#070 - What to Talk About on LinkedIn When You Don’t Love Writing or Storytelling
If you're an operator, you might feel like LinkedIn was made for visionaries.
The platform is full of people sharing stories, ideas, values, and philosophies.
And that’s great — but it doesn’t always reflect how you work.
You solve real problems.
You make decisions that keep things moving.
You quietly build what others talk about.
But when it comes to LinkedIn, you're stuck. You’re not into storytelling and would rather let your work speak for itself.
Here’s the good news:
You don’t need to be a creative writer or storyteller.
You just need a simple way to surface the insights that already live in your day-to-day work.
Operators Have Golden Insights — They Just Don't See It
Operators live inside the how.
Founders talk about vision.
Operators build the machine to make that vision work.
But that’s exactly what people want to learn from.
The key is to shift from:
• “I don’t have stories” → “I solve problems daily. Let me share one.”
• “I’m not good at writing” → “I’ll keep it short and tactical.”
What to Talk About on LinkedIn (With Prompts You Can Actually Use)
Here are 5 repeatable content types with real examples and prompts:
1. The Fix-it Post
Break down a problem you encountered and how you solved it.
Example:
“We noticed our support team was overloaded. 40% of tickets were unnecessary.
We added a ‘Troubleshooting Guide’ in the product flow—volume dropped by 23% in 2 weeks.”
Prompt:
• What was the last bottleneck you cleared?
• What tweak improved a process or metric?
2. Behind-the-Scenes Decisions
People love to learn why decisions were made, not just what they were.
Example:
“We paused hiring for 3 months—not because of budget, but because onboarding was broken.
Fixing onboarding increased new hire ramp-up by 2.5x, and here’s how…”
Prompt:
• What’s a decision you made recently that wasn't obvious to others?
• What data or insight guided you?
3. Playbooks-in-Progress
Share frameworks you use—not perfect ones, just what’s working now.
Example:
“How we run 20-min weekly team huddles that save 6+ hours a week:
Everyone shares blockers.
Prepare a written agenda before the meeting.

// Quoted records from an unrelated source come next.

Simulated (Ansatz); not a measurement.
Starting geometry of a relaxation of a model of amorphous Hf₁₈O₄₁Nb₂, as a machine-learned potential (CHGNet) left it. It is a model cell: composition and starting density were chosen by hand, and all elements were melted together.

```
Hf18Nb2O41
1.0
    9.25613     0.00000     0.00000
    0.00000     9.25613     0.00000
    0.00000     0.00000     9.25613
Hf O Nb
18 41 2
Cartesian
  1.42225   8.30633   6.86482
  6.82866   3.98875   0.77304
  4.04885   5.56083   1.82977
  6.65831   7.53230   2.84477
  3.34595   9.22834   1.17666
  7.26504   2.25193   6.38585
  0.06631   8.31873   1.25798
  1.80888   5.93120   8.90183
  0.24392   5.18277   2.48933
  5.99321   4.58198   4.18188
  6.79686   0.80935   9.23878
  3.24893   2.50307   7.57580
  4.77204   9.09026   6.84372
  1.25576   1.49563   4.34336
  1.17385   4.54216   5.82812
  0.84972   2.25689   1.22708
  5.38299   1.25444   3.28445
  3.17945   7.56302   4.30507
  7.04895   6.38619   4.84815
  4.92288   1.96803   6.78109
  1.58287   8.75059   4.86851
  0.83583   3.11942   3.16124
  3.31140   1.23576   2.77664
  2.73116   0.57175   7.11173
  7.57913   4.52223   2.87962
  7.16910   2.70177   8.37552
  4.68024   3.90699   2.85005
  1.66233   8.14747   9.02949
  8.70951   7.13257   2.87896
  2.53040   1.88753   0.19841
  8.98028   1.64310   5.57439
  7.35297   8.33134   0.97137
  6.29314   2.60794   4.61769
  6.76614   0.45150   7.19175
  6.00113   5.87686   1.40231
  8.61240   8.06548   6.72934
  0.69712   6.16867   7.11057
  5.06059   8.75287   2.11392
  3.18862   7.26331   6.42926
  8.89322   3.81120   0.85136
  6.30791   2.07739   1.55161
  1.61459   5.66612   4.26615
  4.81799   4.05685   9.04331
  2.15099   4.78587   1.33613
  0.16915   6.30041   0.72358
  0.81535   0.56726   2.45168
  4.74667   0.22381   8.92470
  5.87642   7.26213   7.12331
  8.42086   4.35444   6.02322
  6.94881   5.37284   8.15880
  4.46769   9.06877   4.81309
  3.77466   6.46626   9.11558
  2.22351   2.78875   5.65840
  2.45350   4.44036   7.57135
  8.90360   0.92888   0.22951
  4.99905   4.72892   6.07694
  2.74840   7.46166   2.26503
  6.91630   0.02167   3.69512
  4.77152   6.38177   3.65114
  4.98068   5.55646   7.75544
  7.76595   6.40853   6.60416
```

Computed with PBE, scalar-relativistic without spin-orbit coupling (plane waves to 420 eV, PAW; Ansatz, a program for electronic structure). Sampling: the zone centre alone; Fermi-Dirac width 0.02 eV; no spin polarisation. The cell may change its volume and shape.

No updates, only brainstorming.”
Prompt:
• What’s one workflow, dashboard, or ritual that changed how your team operates?
• How did you design it?
4. 'Not This' Lessons
Highlight mistakes or dead ends and what they taught you.
Example:
“We scaled ops using Google Sheets. Worked till we hit 5 team members. Then it broke.
What we learned: Good tooling early saves you when growth kicks in.”
Prompt:
• What’s something you tried that failed?
• What would you do differently?
5. Internal Docs, External Value
Turn internal work into insights—strip the details, share the logic.
Example:
“We built a ‘Red Flags’ doc for hiring:
- Too many short stints
- Confusing project ownership
- Zero mention of failure
Helped us avoid 3 misfits during hiring.”
Prompt:
• What doc, checklist, or Slack message from your week can be reworded as a post?
• What principle does it reflect?
Operator’s Advantage = Credibility + Clarity
The more grounded your content is, the more trust you build.
• Start with bullet points.
• Don’t polish.
• Just show your brain at work.
TL;DR:
If you're an operator, your best content is:
• Tactical
• Observational
• Rooted in actual work
• Easy to reuse from your daily docs
The best writing is thinking made visible.
You’re already doing the thinking. Why not just document it online?